One of the oldest sections of the Muharraq Suq, Suq Al Qaisariya offers a charming shopping experience. Currently undergoing extensive restoration work by the Ministry of Culture, the first phase of the project, which has been completed, features a number of renovated shops, selling a variety of products ranging from pearls to spices and tea, as well as a traditional café - café Zaafaran – arranged around a number of historic madbassahs.
Since antiquity, Bahrain has been famed for its natural pearls which were highly sought after for their unique color and luster (the result of forming at the confluence between fresh underwater springs and the salty sea). Cultured pearls are banned in Bahrain and every pearl purchased locally comes with a certificate of authenticity.
Suq Al Qaisariya is an integral component of the “Pearling, testimony of an island” project. This Pearling trail is approximately 2 miles long and describes the unique story of pearling in Bahrain and its physical testimony. Now considered by UNESCO for a World Heritage listing, this pearling heritage and testimony to a remarkable industry and economy is not presented in one location but as a trail, a path that one can traverse in order to discover different elements of the overall narrative.

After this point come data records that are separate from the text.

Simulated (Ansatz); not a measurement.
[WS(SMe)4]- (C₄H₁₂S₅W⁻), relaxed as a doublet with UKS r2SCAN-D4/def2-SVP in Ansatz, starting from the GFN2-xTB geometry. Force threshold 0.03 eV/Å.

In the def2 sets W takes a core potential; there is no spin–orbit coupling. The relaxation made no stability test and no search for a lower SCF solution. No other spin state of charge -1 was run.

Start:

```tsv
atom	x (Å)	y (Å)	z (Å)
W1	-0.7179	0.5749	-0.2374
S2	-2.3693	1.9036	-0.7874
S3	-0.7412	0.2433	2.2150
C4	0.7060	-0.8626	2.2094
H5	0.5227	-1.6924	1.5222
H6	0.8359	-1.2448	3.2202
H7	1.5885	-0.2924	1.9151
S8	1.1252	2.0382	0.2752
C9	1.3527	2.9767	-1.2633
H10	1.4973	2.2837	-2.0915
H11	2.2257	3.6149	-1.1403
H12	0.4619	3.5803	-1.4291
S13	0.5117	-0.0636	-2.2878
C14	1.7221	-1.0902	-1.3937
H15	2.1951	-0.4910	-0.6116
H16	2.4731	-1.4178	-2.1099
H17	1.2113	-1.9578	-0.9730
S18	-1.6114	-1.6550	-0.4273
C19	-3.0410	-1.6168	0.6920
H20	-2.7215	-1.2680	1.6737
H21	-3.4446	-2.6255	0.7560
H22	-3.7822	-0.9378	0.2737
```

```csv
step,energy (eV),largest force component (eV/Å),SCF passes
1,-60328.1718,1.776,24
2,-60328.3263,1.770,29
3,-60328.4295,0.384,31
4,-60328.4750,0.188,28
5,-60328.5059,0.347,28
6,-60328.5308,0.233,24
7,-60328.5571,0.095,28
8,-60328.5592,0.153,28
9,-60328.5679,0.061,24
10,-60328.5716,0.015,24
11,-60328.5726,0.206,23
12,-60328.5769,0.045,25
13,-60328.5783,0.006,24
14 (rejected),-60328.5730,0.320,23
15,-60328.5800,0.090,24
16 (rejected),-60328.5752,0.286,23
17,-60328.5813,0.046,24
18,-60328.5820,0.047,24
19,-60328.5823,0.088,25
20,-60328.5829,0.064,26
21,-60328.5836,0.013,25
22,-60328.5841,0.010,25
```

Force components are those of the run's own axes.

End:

Taking its visitors from the beach to the old house of one of Bahrain’s grand merchants, the pathway illustrates, in images and sounds, the precious history of Bahrain and its people.
The Qal'at al-Bahrain (Arabic: قلعة البحرين; Portuguese: Forte de Barém), also known as the Bahrain Fort or Portuguese Fort, is an archaeological site located in Bahrain. Archaeological excavations carried out since 1954 have unearthed antiquities from an artificial mound of 12 m (39 ft) height containing seven stratified layers, created by various occupants from 2300 BC up to the 18th century, including Kassites, Greeks, Portuguese and Persians. It was once the capital of the Dilmun civilization and was inscribed as a UNESCO World Heritage Site in 2005. The fort and the tell Qal'at al-Bahrain is built on, are located on the Bahrain island, on the northern seashore. On a clear day it is also seen from Saar. It stands like a "sentinel" near Manama, the capital of Bahrain; it is 6 km (4 mi) away from Manama on the fertile north coast. The tell is the largest in the Persian Gulf region and was built close to the port and by reclamation of seashore land. The archaeological findings, which are unearthed in the fort,reveal much about the history of the country. The area is thought to have been occupied for about 5000 years and contains a valuable insight into the Copper and Bronze Ages of Bahrain.